And then there are the cities that have become old friends.
Maybe you lived in them. Maybe you spent a wonderful few days in them.
For me, New York City is like an old friend.
Coming back into the self-professed greatest city on the world felt every bit as right as collapsing into your lover’s bed at the end of a long-haul flight halfway around the world.
Even having only spent twelve hours in Manhattan previously, I know these streets.
Not with the intimacy that a New Yorker would, obviously, but there’s a sense of familiarity to this skyline. To the steam-spewing subway grates, honking traffic, and towering skyscrapers each representing a different architectural era.
After all wasn’t I, like most TV watching, cinema going westerners, raised in these streets?
Wasn’t I there when Ted professed his love for Robin with a blue French horn?
Didn’t I listen as George, Elaine, and Jerry discussed absolutely nothing in Tom’s Diner in Harlem?

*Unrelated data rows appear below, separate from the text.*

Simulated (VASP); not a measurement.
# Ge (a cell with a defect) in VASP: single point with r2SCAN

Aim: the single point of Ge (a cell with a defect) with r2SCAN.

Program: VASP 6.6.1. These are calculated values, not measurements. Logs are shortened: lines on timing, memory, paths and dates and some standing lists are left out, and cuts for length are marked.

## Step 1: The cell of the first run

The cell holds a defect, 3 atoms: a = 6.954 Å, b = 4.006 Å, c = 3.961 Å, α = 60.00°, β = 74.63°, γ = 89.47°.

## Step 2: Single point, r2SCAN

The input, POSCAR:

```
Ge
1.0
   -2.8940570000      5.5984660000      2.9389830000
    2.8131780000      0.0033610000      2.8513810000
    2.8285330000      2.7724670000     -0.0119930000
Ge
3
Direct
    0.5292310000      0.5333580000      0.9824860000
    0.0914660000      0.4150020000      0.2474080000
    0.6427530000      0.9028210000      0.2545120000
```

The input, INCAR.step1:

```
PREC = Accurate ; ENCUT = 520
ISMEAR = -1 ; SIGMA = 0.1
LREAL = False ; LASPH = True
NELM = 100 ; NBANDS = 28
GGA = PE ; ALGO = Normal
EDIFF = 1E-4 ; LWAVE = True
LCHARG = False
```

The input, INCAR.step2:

Isn’t that the skyscraper from which Spider Man swung to save some nameless, screaming plot point?
More so than perhaps any other city on earth, New York City feels like coming home to an old friend. Maybe not a friend you’d trust not to draw a penis on your forehead while you’re passed out.
Maybe it’s the kind of friend who, after a few beers, might get irate and throw a punch or two.
But it also feels like the kind of friend who, the next day, would know there’s no need to apologize. It’s in the past.
Harlem
The traffic overwhelms us as our red Mustang convertible nudges its way into the current of metal and red-faced, sweaty-browed commuters.
It’s a cold March afternoon and the top is up. The sun may be shining, but the cold in the air is far from welcoming.
I ride shotgun, barking out directions as they’re fed to me by Google Maps’ chipper voice. My friend grips the wheel with white-knuckles. We’ve encountered nothing like this in the entirety of the Great US Road Trip.
We don’t need to discuss our decision. Ten minutes in Manhattan traffic and we’re ready to hand our rental in a few days early.
An hour later, we’re in the back of an Uber and making our way towards Harlem.
Crowded delis, cheap hotels, and the emerald of Central Park roll by out our window.
I’d like to say it’s only my friend who is as starry-eyed as a virgin as we pass landmarks we recognise, but I’m not above slack-jawed gawking.
This is fucking New York City.
We set up camp in HI New York City for the duration of our visit. It’s an intimidating edifice at first glance. A towering mansion that seems more likely to be home to super-powered or magically gifted teens than the motley of ages and nationalities that instead people it.
Our dorm-mates are a pair of Korean backpackers who perfectly fit the Asian tourist stereotype, but at breakfast we see a foursome of blue-haired old ladies still wearing their pajamas as they gossip over awful American coffee and fresh muffins.
“We’re in Harlem?” my companion asks with doe-eyed fear, “Won’t we get stabbed by gang-bangers?”
A quick scan of the clean street with its bustling businesses and generally friendly looking pedestrians seems at odds with whatever reputation he seems to think the place holds.
“I think we’ll be okay,” I assure him as I wander off in search of a barbershop to get a haircut and straight razor shave.
It’s not quite Pops and Luke Cage discussing baseball over my shoulder, but the tiny little barbershop certainly fits the rest of the bill. It’s all 1950s style machismo, hair clippings, a too-small TV, and the scent of talcum powder and soap.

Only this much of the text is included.